[CF-metadata] example H4 (was Pre-proposal for "charset")

Jonathan Gregory j.m.gregory at reading.ac.uk
Thu Mar 2 12:26:57 MST 2017


Dear Bob et al.

Yes, this thread is currently not about your charset proposal, but about H4,
because of its being an example. My request for an example arises because I
guess that when CF metadata contains char arrays, it should already be clear
from their purpose (within CF) whether they are characters or strings.

However that doesn't seem to work in the case of H4, as you say. As David says,
> I think that such a variable contains spatial information for the
> implied instance dimension. Therefore I think that the "cf_role" variable
> should be an auxiliary coordinate variable and treated accordingly, thus
> removing the ambiguity that Jonathan points out.
... but it isn't. I recall discussing this point with Steve Hankin and John
Caron when ch 9 was being drafted, but I hadn't seen the full implications.
John argued that we shouldn't require all station variables to be listed in
the coordinates attribute, thus making them formally auxiliary coordinate
variables, in case there were lots of them. He argued that association by
sharing the same dimension is sufficient. Although it's not like the rest of
the CF convention, I would say, association in this way *is* sufficient, when
there *is* a station dimension. In this case there isn't!
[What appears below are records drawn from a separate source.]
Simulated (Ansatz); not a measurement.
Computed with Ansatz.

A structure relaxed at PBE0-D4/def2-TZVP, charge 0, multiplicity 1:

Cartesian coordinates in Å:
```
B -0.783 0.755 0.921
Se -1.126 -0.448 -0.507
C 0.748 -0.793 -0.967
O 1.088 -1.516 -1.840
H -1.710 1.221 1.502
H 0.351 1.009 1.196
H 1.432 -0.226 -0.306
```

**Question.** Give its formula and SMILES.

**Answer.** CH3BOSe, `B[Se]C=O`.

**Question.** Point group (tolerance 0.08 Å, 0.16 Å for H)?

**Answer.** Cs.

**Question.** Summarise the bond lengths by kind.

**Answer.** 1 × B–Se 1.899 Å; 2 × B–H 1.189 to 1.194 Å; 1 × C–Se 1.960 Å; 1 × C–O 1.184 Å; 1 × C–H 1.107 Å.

What if you had, in the same file, two data variables, containing a timeseries
timeseries from a single locations, with no station dimension, so each
timeseries has just a time-dimension. You can include some station identifier
with cf_role="timeseries_id", but there's no way to know which station it
identifies, so this is useless. As far as I know it's legal - or have I over-
looked something? If it's legal now, I would say this is the first case we've
had where the CF convention is actually defective - I mean, not just the text,
but the design of the convention - so we must change it.

It could be fixed by any of these methods:

* require there to be a station dimension if you want to include any station-
related variables in the file which aren't listed in the coordinates attribute.

* require all station variables to be listed in the coordinates attribute (if
there is no station dimension).

* require all data variables in the file to apply to the same station, so that
the file deals with only one location (if there is no station dimension).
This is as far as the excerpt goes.